Assuredly the flood story of Gilgamesh and Noah are similar. They seem to refer to some kind of a Mesopotamian flood in the late Pleistocene when the Persian Gulf sea level was 200 feet lower than today. You may not know that Ararat where the Ark came down was transliterated by ancient Jews from the word Urartu-a defunct nation on the east side of the Euphrates River-a reasonable place for a boat to come to rest after a storm and tidal surge.

The first human civilization or proto-civilization may have been on along the Persian Gulf littoral where people had gathered walking over across the lower Red Sea from Africa long ago. With the rising sea level at the end of the Wisconsin Ice age a starter mud-brick built city may have suddenly flooded when a river berm or natural diking system gave way.

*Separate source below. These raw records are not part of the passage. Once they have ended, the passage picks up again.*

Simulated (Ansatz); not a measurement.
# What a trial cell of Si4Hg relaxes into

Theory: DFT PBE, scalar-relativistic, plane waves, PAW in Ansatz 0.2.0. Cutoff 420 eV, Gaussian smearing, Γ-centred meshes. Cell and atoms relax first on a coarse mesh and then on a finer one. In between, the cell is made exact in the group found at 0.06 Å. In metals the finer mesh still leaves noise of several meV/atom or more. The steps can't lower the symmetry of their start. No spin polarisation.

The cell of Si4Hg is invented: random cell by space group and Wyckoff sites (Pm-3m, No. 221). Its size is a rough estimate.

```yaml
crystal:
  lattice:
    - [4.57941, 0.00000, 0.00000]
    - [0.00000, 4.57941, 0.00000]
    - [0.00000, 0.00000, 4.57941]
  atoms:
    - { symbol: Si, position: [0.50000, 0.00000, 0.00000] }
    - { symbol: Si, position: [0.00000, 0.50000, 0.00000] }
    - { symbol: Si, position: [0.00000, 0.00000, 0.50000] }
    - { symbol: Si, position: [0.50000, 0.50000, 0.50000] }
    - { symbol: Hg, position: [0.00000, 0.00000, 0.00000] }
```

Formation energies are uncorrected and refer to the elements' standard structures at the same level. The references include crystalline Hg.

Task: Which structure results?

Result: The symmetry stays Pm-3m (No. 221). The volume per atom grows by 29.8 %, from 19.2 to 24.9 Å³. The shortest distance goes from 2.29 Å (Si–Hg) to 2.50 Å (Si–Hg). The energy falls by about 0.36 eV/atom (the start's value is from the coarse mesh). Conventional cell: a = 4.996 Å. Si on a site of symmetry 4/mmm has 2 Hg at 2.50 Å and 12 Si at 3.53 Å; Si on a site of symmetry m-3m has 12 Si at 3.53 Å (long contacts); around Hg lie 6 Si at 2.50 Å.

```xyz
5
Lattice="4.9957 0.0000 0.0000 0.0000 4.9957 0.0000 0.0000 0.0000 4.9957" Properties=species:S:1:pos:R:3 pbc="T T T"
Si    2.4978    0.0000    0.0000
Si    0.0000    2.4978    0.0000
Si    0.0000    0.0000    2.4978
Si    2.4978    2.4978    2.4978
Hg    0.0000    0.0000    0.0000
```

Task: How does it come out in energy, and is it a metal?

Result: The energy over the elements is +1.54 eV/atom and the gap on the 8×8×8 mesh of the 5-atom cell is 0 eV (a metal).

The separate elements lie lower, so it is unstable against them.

In some parts of the Bible the word 'Earth' is a synonym for dirt. In ancient cultures the entire world was sometimes defined as the distance a man could walk in three days. If all of the dirt (Adamas in Arabic I think) was suddenly flooded yet Noah was prepared it would have been a cataclysmic event when the entire civilization was wiped out. The sons of Noah had someplace to go you might recall, after the flood that is.

There are numerous theoretical contexts that may be made by reasonable people to account for the flood story and of Noah-too many for me to write about here.